But rational basis review is the funhouse mirror standard for evaluating the constitutional permissibility of legislation. Courts do not actually analyze reality, the world as it actually exists, when analyzing a specific case under rational review. Instead, while implementing a steadfast suspension of disbelief, the court is analyzing a legal fiction. Rational basis review requires the court to squint sidelong at the challenged legislation, and pretending to believe in the white lies and polite excuses provided by the State in its defense. So long as the resulting revisionist version of the law that the court comes up with is not itself offensive to the Constitution, then the court will pay no mind to the man behind the curtain.
So could the 9th Circuit correctly claim that Proposition 8 doesn’t meet even this lenient standard for constitutionality? Probably not. Even though all of the arguments in favor of Prop 8 are — objectively speaking, mind you — entirely asinine, a hefty dose of absurdity has never been a bar to legislation passing muster under rational basis review.
But it’s difficult to place the blame on the 9th for deviating from some idealized “true” rational basis standard when the Supreme Court has repeatedly indicated that we are no longer playing by that same rulebook. “True” rational basis is still applied today to abstract economic or administrative regulations, it is not a dead letter in all respects, but it hasn’t been applied to an intimate associations case since around the time of Bowers v. Hardwick.
There are a number ways in which the Supreme Court could choose to synthesize the line of cases leading up to Perry. The most obvious and straightforward method would be to simply go ahead and recognize sexual orientation as a quasi-suspect class, full stop. But that is not a politically feasible outcome, nor would it necessarily result in the fullest integration of existing precedent.
Looking from Skinner to Griswold, to Eisenstadt, Tremble, Moreno, Lawrence, and now Perry, the formulation that I would suggest is this: there is no legitimate state interest in imposing disabilities on individuals that are members of non-traditional family arrangements because they are members of non-traditional family arrangements. Whether interpreted as recognition of a broadly defined quasi-suspect class or as a fundamental right to be free from illegitimate interference with the choices central to personal dignity and autonomy, the result would be the same. While applying something well below a strict scrutiny evaluation, the U.S. Supreme Court has nevertheless repeatedly recognized that legislation which singles out “non-traditional” family structures for disfavored legal status cannot be rationally based upon (1) the State’s unsupported assertion that the family arrangement it is endorsing is preferable because of the arrangement’s ‘traditional’ character or inherent moral superiority; or (2) a marginal benefit to a legitimate objective that, either due to the de minimis amount of the benefit or its dubious probability, is so disproportionate with the scope of the harm imposed on the disfavored family structure as to compel the conclusion that the surmised benefit is not the actual purpose of the law.
In other words, a summary of the Court’s prior case law in this area it looks a fair bit like Perry.
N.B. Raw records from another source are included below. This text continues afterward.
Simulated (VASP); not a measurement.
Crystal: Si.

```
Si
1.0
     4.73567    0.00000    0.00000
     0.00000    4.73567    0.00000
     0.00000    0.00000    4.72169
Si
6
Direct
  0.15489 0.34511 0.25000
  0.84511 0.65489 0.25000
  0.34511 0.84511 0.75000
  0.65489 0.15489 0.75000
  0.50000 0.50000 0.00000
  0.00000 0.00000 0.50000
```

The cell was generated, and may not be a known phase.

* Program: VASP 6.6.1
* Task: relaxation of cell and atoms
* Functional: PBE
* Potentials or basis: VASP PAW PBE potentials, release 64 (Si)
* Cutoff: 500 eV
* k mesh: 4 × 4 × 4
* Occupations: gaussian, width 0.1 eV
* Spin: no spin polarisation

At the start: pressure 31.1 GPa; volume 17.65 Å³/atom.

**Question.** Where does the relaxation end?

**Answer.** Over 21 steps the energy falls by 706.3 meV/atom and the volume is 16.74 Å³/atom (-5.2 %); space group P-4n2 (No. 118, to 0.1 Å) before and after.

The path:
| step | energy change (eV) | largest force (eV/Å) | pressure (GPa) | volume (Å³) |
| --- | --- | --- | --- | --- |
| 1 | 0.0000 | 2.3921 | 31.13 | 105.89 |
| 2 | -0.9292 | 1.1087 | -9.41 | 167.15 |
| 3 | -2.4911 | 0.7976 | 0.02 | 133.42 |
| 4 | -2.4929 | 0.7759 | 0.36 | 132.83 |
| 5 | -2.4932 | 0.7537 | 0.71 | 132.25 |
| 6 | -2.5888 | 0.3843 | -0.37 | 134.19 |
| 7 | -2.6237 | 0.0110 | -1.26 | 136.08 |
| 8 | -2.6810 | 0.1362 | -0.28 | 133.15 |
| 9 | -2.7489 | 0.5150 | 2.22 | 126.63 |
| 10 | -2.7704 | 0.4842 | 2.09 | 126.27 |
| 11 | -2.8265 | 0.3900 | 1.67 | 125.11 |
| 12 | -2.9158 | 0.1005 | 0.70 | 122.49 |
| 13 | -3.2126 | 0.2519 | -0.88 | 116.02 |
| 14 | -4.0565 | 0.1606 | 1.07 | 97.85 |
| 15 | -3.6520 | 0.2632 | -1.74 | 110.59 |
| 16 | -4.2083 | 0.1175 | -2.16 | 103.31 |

But this is by no means limited to the question of same-sex marriage. The protections applied in Perry are equally applicable to protections enjoyed by heterosexual couples, even if for political reasons it is gays and lesbians that are more often the target of infringing legislation. If rational basis review were truly applicable to legislation in this realm, however, the State would have broad powers to eliminate or prohibit any union it thought not ideal, gay or straight, so long as the prohibition was not based on a class protected by strict scrutiny.
Consider a situation in which the State has enacted a law known as “the Homemaker Act,” which mandates that, henceforth, in order for any marriage to be recognized, or continue to be granted recognition, one partner must act as the primary caretaker of the home while the other partner is the breadwinner. The law would not make any distinctions based on gender — it doesn’t matter whether the wife or the husband stays home to tend the hearth, as long as someone does.
Is there any reason, under the arguments advanced by Prop 8 proponents, that such a law could be constitutionally invalidated? Not that I can see.
After all, this is a well established traditional conception of marriage. The purpose of marriage is to permit couples to engage in an efficient division of labor while assuring a certain minimum degree of security to all parties involved, so that a married couple can have one parent stay home and personally raise children — which is the optimal environment for a child to be raised in — instead of shipping the kids off to day-care to be raised by strangers. By making the working spouse obligated to support the non-working spouse for life, the non-working spouse will have sufficient assurance of future support to be able to forgo any ability of generating income for themselves, and is able to focus all efforts on raising children without the risk of being left destitute. Marriage exists because a spouse that stays home to raise children is thereby put in an extremely vulnerable position — one which the state has mitigated through the series of legal obligations known as marriage.
In other words, if you are in an intimate personal relationship with another person, but both parties are working, you have absolutely no need for the protections offered by marriage. The State has no interest in legally recognizing a couple where both parties have adequate incomes so that neither is reliant upon the other. Although it’s true that dual-income couples can and do reproduce, because neither party has been made financially vulnerable by the arrangement, marriage does not provide any additional benefit to the couple’s ability to raise children, and it is unnecessary to grant privileges where it will do nothing to support the State’s objectives. Moreover, because of “the state’s legitimate interest in promoting the family structure that has proven most likely to foster an optimal environment for the rearing of children,” as one Amici in Perry put it, the State can offer incentives to couples that have adopted this ideal family structure — which are the only couples that benefit from this incentive anyway — while denying it to couples that are not providing the ideal family structure. Allowing all couples to get married would, after all, undermine the social understanding of marriage as an enterprise dedicated to the rearing of children.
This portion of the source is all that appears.